EMPOWERING STUDENT WELLNESS

DELAYED GRATIFICATION
BY MATT EDWARDS (SECONDARY CHAPLAIN)
Once we can believe and accept that life is difficult, delayed gratification becomes one of the tools that can enrich our lives and help develop us into more productive and responsible people.
When I was growing up, I was taught to eat the things I didn’t like first, so I could enjoy what I liked at the end. Without realising it, I was being taught to delay the good stuff so that I could enjoy it more later. If we avoid the more challenging everyday tasks we need to do, it can feel like they are hanging over our heads. Rather, by doing the hard things first, we can have more freedom to enjoy our time doing the things we find easier or more pleasant.

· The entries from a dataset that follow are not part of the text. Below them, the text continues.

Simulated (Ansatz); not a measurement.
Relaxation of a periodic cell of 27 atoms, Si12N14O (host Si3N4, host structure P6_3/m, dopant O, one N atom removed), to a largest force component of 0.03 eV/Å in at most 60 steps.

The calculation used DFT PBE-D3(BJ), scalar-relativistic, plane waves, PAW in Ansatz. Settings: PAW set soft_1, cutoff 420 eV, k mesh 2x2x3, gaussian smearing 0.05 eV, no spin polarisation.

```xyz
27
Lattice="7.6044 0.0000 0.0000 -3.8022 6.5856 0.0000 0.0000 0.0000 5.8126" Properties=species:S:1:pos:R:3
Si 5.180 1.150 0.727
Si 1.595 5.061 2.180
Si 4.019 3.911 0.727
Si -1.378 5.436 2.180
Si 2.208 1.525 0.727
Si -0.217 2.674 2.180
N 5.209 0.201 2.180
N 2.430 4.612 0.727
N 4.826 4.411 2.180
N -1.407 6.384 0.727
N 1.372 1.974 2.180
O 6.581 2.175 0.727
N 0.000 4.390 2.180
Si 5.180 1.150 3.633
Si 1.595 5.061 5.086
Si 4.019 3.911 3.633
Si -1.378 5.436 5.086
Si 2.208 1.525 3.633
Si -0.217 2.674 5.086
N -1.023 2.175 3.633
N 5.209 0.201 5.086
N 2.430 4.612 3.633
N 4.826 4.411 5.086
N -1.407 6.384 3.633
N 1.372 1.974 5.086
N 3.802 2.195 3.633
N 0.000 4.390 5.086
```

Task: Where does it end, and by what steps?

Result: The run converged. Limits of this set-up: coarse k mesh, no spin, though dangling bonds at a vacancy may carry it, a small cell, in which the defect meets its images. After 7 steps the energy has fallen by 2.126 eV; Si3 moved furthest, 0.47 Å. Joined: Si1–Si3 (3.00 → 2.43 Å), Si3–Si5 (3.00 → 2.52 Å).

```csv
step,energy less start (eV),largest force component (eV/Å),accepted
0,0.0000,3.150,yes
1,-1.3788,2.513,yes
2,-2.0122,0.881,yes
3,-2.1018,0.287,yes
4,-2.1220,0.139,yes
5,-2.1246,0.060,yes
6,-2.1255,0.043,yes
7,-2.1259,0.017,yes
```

Avoidance and ignorance are common responses to facing the pain that problems generate. This is often expressed as distraction. Yet, we happen to have access to things we can enjoy “at the ready.” To think that our phones, even 10 years ago, had far superior processing power than the spacecraft that NASA sent to the moon, Uranus, and Neptune is startling. So, because our society channels us to be averse to pain and we have ample means of distracting ourselves from it, what is the suggested method to delay gratification?
Scott Peck suggests three things for our kids: they need a sense of self-worth, a safe place to exist, and people around them who model and practice delayed gratification as part of their own lives. If a child feels that they are a valuable person and that they have a secure existence, they have a strong and healthy platform to face difficulties. Of course, when they see how others confront these difficulties, it makes it much easier to apply this to their own lives too. Particularly when others are willing to suffer the pain alongside them, they can see that it is actually worth suffering themselves.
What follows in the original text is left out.